BigTech firms are playing an increasingly prominent role in the financial system and have begun to provide financial services. Some BigTech firms have grown rapidly in the past decade and, on some measures, are comparable in size or even bigger than some of the world’s largest financial institutions.
Such firms benefit from having large existing customer bases and from collecting and analysing their customers’ data. They can use this to achieve scale rapidly across different business lines, including in financial services. They also tend to have significant financial resources and are often able to access capital and funding at lower cost than some large financial groups.
BigTech firms differ in both the breadth of financial services they offer and in the nature of their interaction with incumbent financial institutions. In advanced economies (AEs), such companies’ financial activities are generally more narrow (e.g. focused on payments), and tend to complement the activities of existing financial institutions.
In emerging markets and developing economies (EMDEs), BigTech firms provide a broader range of financial services such as lending, insurance and asset management. This variation may be due to differences in financial development, approaches to financial regulation, and the penetration of financial services across different geographies.
This report examines recent developments in the provision of financial services by BigTech firms, and the resulting benefits and risks to financial stability.
Various modes of interaction
Various modes of interaction are emerging between BigTech firms and financial institutions. Some involve partnerships, for example where BigTech firms provide technology infrastructure to financial institutions. In some markets, BigTech firms also compete directly with existing financial firms. The overall response of incumbent financial institutions to BigTech firms’ entry in financial services and its effect on their business models is likely to vary across institutions and markets.

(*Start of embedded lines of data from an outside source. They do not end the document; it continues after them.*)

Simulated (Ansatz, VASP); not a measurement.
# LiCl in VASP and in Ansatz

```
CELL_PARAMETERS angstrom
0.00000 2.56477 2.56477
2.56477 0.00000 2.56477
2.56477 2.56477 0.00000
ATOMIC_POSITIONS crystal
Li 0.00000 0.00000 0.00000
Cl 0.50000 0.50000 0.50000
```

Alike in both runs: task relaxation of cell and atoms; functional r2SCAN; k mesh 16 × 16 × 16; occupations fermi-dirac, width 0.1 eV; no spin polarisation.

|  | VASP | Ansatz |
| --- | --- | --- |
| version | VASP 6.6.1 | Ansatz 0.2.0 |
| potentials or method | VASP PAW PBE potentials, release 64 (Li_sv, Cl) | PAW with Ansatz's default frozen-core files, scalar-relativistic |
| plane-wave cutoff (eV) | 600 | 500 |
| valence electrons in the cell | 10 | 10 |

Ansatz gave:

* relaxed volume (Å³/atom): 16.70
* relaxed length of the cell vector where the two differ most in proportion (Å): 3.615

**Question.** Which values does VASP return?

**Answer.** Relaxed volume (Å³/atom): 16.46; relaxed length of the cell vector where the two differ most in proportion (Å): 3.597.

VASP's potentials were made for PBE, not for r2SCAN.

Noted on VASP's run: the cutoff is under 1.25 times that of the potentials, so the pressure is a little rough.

The activities of these firms in the financial services sector have numerous benefits. These include the potential for innovation, diversification and efficiency in the provision of financial services. They can also contribute to financial inclusion, particularly in EMDEs where they have the potential to increase access to financial services by previously unbanked populations, improving financial inclusion and facilitate access to markets that were previously untapped, a particularly important benefit for small and medium sized enterprises (SMEs) competing with incumbents in financial services.
The third-party services offered by BigTech firms also may provide access to technologies like artificial intelligence and data analytics capabilities previously unavailable to the wider marketplace.
BigTech firms’ activities may also pose risks to financial stability. Some risks are similar to those from financial firms more broadly (including FinTech firms), and have been the subject of previous work by the FSB. These include financial risks that stem from leverage, maturity transformation and liquidity mismatches, as well as operational risks including those that might arise from potential shortcomings in governance, risk and process controls.
BigTech firms engaging in financial services may also pose risks to financial stability that are different to, or more prominent than, those from FinTech firms more generally. These risks to financial stability might be greater in countries where firms become significant providers of financial services. Such risks are, by their nature, uncertain and forward looking, given that BigTechs’ provision of financial services is relatively nascent in most jurisdictions.
Some potential risks stem from how firms could use their network and infrastructure to achieve scale in financial services very rapidly. Competition from BigTech firms might reduce the resilience of financial institutions, either by affecting their profitability or by reducing the stability of their funding.
BigTech’ widespread access to valuable customer data could also be self-reinforcing via network effects. The scale and complexity of linkages between BigTech and financial firms could also act as channels for the propagation of risk. Such linkages arise from financial institutions’ dependence on third-party services provided by some BigTech firms.
Other linkages arise through BigTech firms’ partnerships with financial institutions to originate and/or distribute financial products. These risks may be particularly significant if such financial services are not readily substitutable, and if BigTech firms’ risk management and controls are less effective than those required of regulated financial institutions.
A further overarching consideration is that a small number of BigTech firms may in the future come to dominate, rather than diversify, the provision of certain financial services in some jurisdictions. If this were to occur, the failure of these firms could lead to widespread disruption. In particular, this might be a risk if BigTech firms’ activities in financial services were not accompanied by appropriate risk management and regulatory monitoring, or if BigTech firms’ customers were not able to readily switch to other providers of financial services.
These developments raise a range of issues for policymakers. The activities of BigTech firms in financial services may be subject to regulation in most jurisdictions. There is a question, however, of whether additional regulation and/or financial oversight may be warranted.
Regulators and supervisors might also be mindful of the degree to which the resilience of incumbent financial institutions and the viability of their business models might be affected by their interlinkages with and competition from BigTech firms. Finally, BigTech firms’ ability to leverage wide-ranging customer data raises considerations for authorities regarding policies governing data ownership, access and portability.